Michigan State added 7th year, starting at $7.25M, to land former Oregon State coach Jonathan Smith
By LARRY LAGE
AP Sports Writer
EAST LANSING, Mich. (AP) — Michigan State had enough competition from Power Five college football teams also hoping to hire Jonathan Smith that it added a seventh year to his contract, helping a shaken program land the former Oregon State coach.
“I was nervous a couple weeks ago because there were jobs that were talking about being open — and there were jobs that were open — that were looking at him,” athletic director Alan Haller said Tuesday, adding that Smith will make $7.25 million in his first season. “I had to step up my pursuit.”
The Spartans had a lot at stake to get it right.
They’re coming off a 4-8 season stunted by a scandal that led to Mel Tucker being fired and entering a year with the Big Ten expanding to include Oregon, Washington, USC and UCLA from the Pac-12.
“There’s no other Big Ten coach that is going to have that jump-start on those four schools,” said Haller, who interviewed 12 coaching candidates at least once.
Smith will need all the help he can get because Michigan State has had only one winning season in four years.

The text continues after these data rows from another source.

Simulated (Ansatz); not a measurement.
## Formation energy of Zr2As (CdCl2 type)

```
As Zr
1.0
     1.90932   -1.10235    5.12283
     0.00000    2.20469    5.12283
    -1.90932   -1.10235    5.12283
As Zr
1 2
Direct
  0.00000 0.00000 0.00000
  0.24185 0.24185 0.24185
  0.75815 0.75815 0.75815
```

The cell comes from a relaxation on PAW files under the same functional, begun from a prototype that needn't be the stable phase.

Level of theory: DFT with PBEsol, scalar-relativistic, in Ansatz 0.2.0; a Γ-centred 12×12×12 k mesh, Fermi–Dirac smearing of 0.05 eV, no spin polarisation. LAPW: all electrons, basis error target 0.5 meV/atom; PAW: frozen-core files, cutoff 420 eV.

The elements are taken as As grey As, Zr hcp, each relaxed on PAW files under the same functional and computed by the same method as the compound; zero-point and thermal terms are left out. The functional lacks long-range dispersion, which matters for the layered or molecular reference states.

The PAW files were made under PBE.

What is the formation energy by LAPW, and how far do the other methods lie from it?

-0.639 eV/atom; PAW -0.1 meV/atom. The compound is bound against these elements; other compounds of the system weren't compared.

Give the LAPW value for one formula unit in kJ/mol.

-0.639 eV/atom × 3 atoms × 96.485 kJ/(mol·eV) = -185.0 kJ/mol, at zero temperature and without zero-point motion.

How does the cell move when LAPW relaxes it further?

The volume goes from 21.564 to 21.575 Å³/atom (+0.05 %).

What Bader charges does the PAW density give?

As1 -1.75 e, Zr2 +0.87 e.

The program’s history is marked by inconsistency, showing it can win 36 games and two conference titles in a three-year span as former coach Mark Dantonio did, and yet failing to sustain success in any decade since joining the Big Ten in 1953.
“A lot of us in this room understand, this is going to take some work,” Smith said at his introductory news conference at the Breslin Center. “I am definitely excited and up for the challenge — and the opportunity.”
Smith is scheduled to get a $100,000 raise in each year of his contract, getting $7.85 million for his seventh season in 2030.
This will not be Smith’s first shot at turning around a team, and the Spartans who stay and those who choose to come will hear his mantra, “low ego, high output,” early and often.
Oregon State was winless in conference play and had only one victory the year before it brought Smith back to campus.
“The place was not having a ton of success, had some turmoil,” he recalled.
The Beavers were just 2-10 in 2018 during Smith’s first season and improved enough under him to win 25 games over the last three seasons of his six-year stay. He won 10 games last year, sharing Pac-12 Coach of the Year honors, and finished with a 34-35 record over six seasons at his alma mater.
The 44-year-old Smith was born in Pasadena, California, a mile from the Rose Bowl. He went to Oregon State as a walk-on and became a two-year captain and starting quarterback for Mike Riley and Dennis Erickson, coaches he worked for at the school as a graduate assistant.
Smith coached quarterbacks at Idaho, Montana and Boise State, where he coached with Chris Petersen and left with him to call plays as his offensive coordinator at Washington.
“I like that he’s a regular guy,” Michigan State basketball coach Tom Izzo said. “I like that he was a walk-on, who has been through the process, starting as a grad assistant. It reminds me of myself.”
During Smith’s first 48 hours at Michigan State, he had dinner with Izzo and spent time with the last coach to turn the football program around.
Dantonio — who retired in 2020 but returned to the coaching staff after Tucker’s firing — inherited a team coming off three losing seasons under John L. Smith, and surpassed Duffy Daugherty as the school’s all-time winningest coach while winning three Big Ten titles from 2007 to 2019.
“I had an opportunity to sit down with coach Smith for an hour and I was impressed,” Dantonio said. “He’s got a good plan moving forward and you can tell he’s a meticulous person who can carry out his plan because he’s done it before.”